Eckhaus and Latta have been interested in such multidisciplinary crossovers and ideas since they founded their brand in 2011, one year after graduating from the Rhode Island School of Design. In the following years, they attracted support and attention from both art and fashion communities. MoMA PS1 exhibited their garments in the 2015 show “Greater New York.” In 2016, they opened a shop in Los Angeles, and also participated in the Hammer Museum’s “Made in L.A.” biennial. Last summer, the Museum of Arts and Design showed newly commissioned Eckhaus Latta pieces.

Installation view of “Eckhaus Latta: Possessed” at the Whitney Museum of Art, New York, 2018. Photo by Thomas McCarty. Courtesy of the Whitney Museum of Art.


Their clothing often evinces a kind of loose, patchwork, DIY vibe that’s more interested in individuality than fit or beauty. Sometimes it involves postconsumer plastics. Other times, it literally frees the nipple—or a pregnant stomach. In Women’s Wear Daily, Misty Sidell once defined Eckhaus Latta’s aesthetic as melding “utilitarianism, pansexuality, streetwear and thrifted silhouettes into a unique, counterculture aesthetic.”

Fashion insiders have celebrated Eckhaus and Latta’s diverse runway model casting, which blends professionals and non-professionals, and always includes a brilliant amalgam of body types, skin colors, gender expressions, and ages. Their campaigns have also commanded attention: Advertisements for the brand’s spring/summer 2017 collection captured models having sex. Another marketing effort involved a film in which people wearing Eckhaus Latta garments sat in a bathroom and directly addressed the camera, in the style of Real World confessionals.

Whitney curator Christopher Lew began speaking to Eckhaus and Latta about a potential show over four years ago, before he even started working at the museum. He’d heard about them through stylist Avena Gallagher, among other peers. “In recent years, there’s a lot of overlap between art and fashion with younger designers, especially in New York,” Lew said. Still, he didn’t want to stage a traditional clothing exhibition with a parade of mannequins, and opted instead for a more inventive format.

His efforts have paid off. Entering the Whitney’s lobby gallery space, visitors walk into a dark passage with exposed metal beams. Lightbox photographs by British photographer Charlotte Wales hang on and lean against the walls, depicting highly stylized, magazine-ready portraits of models wearing Eckhaus Latta designs.
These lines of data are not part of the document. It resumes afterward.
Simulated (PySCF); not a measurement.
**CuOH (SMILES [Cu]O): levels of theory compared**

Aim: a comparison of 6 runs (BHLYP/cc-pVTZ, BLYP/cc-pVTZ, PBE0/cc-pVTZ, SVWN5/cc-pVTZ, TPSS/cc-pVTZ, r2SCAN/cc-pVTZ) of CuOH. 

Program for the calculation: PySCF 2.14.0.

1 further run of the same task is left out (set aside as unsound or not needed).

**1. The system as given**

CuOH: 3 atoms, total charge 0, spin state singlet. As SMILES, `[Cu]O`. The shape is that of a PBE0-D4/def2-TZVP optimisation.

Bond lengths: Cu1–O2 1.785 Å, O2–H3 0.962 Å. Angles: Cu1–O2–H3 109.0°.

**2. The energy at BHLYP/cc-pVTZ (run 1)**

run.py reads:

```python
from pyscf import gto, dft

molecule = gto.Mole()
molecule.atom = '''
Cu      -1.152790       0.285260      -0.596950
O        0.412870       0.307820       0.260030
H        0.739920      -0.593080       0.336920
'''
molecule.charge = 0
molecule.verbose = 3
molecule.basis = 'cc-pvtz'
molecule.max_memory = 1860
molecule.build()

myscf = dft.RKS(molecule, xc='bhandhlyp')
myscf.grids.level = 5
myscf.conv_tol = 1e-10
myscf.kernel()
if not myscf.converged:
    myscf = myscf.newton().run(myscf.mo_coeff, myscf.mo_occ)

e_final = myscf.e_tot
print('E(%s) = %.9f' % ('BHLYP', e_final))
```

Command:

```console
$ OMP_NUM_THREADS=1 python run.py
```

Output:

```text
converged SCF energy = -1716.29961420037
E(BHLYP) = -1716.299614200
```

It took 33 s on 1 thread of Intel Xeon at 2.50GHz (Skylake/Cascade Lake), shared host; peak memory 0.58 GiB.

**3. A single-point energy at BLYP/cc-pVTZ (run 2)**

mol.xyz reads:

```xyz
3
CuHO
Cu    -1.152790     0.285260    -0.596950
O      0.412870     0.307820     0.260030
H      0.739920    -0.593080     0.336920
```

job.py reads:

Installation view of “Eckhaus Latta: Possessed” at the Whitney Museum of Art, New York, 2018. Photo by Thomas McCarty. Courtesy of the Whitney Museum of Art.

Lew said the pair was interested in investigating commerce, retail, and how brands disseminate images. The exhibition allows people to handle and try on Eckhaus Latta clothes, getting the full experience—whether they buy or not. (For those looking to possess more than memories of the Whitney show, there’s a working cash register; museum employees serve as both salespeople and docents.) Red Bull Arts set one precedent for this model in 2014 with a retail exhibition that displayed products by over 30 artists, from Bjarne Melgaard to Lizzie Fitch and Ryan Trecartin. In 2016, the New Museum also veered into fashion/art territory when it mounted a Cheryl Donegan exhibition. During its run, the institution hosted a fashion show to debut the artist’s collaboration with designers Print All Over Me.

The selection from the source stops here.